The 11th annual Big Sky Documentary Film Festival kicked off this weekend. As this year’s theme is humor, we hope you are able to share laughs with family, friends and fellow community members! There are some food and agriculture films coming out this year too. Check them out!
Dryland
Set in Eastern Washington’s dryland wheat country, the film follows Josh and best friend Matt over ten years, as they pursue their passion for farming and quest for victory in the annual Lind Combine Demolition Derby. With barn-raising fervor, this annual event raises funds for the community of 500, while supporting the legacy of regional family farms. Called “a bittersweet and beautiful new film” by Modern Farmer magazine, Dryland plays a cinematic duet between an exuberant, freewheeling spectacle and a meditation on our changing heartland.
The sign on remote US 395 in Eastern Washington first enticed the filmakers in 2003: “Welcome to Lind. Drop in – Mt. St. Helens did! Combine Demolition Derby and Rodeo.” Intrigued, Sue Arbuthnot and Richard Wilhelm, the creative forces behind Hare in the Gate Productions pulled into the Lind rodeo arena to observe the drivers’ meeting a week before the derby. “We were immediately struck by the participants’ love of family, land, community and the willingness to fight for a threatened way of life,” Sue notes.

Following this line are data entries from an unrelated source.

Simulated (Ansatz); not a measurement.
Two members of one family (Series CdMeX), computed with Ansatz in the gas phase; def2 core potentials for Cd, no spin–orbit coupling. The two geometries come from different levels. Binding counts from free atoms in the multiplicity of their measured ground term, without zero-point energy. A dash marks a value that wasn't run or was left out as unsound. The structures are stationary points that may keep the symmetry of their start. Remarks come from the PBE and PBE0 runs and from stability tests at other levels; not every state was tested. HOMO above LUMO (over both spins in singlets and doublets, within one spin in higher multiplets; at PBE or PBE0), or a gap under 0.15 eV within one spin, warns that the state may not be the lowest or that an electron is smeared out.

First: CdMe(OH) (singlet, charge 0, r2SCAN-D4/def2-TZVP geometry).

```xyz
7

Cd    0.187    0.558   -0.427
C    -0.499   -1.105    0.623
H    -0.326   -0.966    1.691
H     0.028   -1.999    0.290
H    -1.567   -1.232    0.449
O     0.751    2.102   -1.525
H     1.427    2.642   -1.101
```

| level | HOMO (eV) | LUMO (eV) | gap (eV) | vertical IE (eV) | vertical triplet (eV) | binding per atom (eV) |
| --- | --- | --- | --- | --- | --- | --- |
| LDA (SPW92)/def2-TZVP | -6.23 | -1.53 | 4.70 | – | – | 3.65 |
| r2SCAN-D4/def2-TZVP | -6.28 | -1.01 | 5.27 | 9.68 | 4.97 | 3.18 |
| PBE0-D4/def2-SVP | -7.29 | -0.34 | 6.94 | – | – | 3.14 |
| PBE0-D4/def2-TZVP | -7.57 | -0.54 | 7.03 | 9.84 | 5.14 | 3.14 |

Over the years, filmmakers returned to follow Josh and Matt through high school and college, as they piloted “JAWS” – a hulking blue vintage combine – in the annual derby. But even as they ride to victory, Josh and Matt witness their town dying. Then, Josh loses a lifelong bid to stay on his fourth-generation farm and must leave to find work. A theme all too common, as agricultural technology advances, and the need for labor wanes – fewer young farmers can stay on the land. Higher costs force farmers to consolidate or grow, and many family farms and the rural areas depending on them simply disappear.
The film showcases an original score by Mark Orton, who most recently scored the Oscar-nominated Nebraska, shot partially in Montana. Orton’s multi-instrumental score deftly characterizes the yearning of a young farmer, his community, and the striking landscape they cherish. Songs by John Mellencamp, founding member of Farm Aid, who donated a song, and the legendary late Don Walser, round out the film’s soundtrack.
Audiences of all ages and background will be inspired by youthful optimism, generational perseverance, and a town cultivating rural resilience. As Americans increasingly seek connections to the source of food and the craft of farming, and as concerns about food security and a desire for healthier diets have altered urban behavior across the country, this tale is more timely than ever.
The filmakers, composer and members of the cast will be present and available for questions after the screening. More information can be found at Hare in the Gate website, or join the Dryland conversation on Facebook.
Screening opportunities
Historic Wilma Theater – Saturday, February 22nd – 10:00 a.m.
Willard Alternative High School – Wednesday, February 19th: 1:00 – 2:30 pm
Sentinel High School – Thursday, February 20th: 10:05 – 11:35 am
Big Sky High School – Friday, February 21st: 7:50-9:30 am
Occupy the farm
200 people walk onto the last piece of East Bay farmland with tools, tents and 15,000 seedlings. They plant two acres of crops to stop a real estate development. After three weeks riot police evict them. But, the crops survive, and their direct action alters the fate of the land. Occupy the Farm is a film funded by a successful Kickstarter campaign. Todd Darling captures the story of urban farmers in San Pablo, CA fighting to preserve one of the last tracts of land for farming in the urban East Bay. The owners of these 14-acres, the University of California, Berkeley, planned to replace this agricultural research station with a Whole Foods shopping mall, condos and sports fields.
This feature documentary follows the story of how a 14-acre piece of land sparked a heated battle of University opposition, community involvement, legal action and water access. The farmers and the neighbors didn’t just walk onto the Gill Tract to “protest,” they arrived ready to create a completely different version of the land’s best use. What starts as a joyful flurry of hard work and commitment, becomes a very different scene at the end of three weeks. Barricades, frenzied media and riot police.
As the young urban farmers of Occupy the Farm challenged the plans of this piece of publicly owned land, filmmaker Todd Darling and his crew picked up their cameras and captured the story. They witnessed the dramatic and rapid evolution of tactics and strategy of both farmers and their adversaries. Occupy the Farm captures a significant and on-going conflict: the showdown between over-development of agriculture, as well as the contest of wills between a grassroots, consensus based action, and the more rigid power structure of California’s largest landowner. This film reveals a new form of activism for the 21st Century and is sponsored by the Social Justice fund Northwest.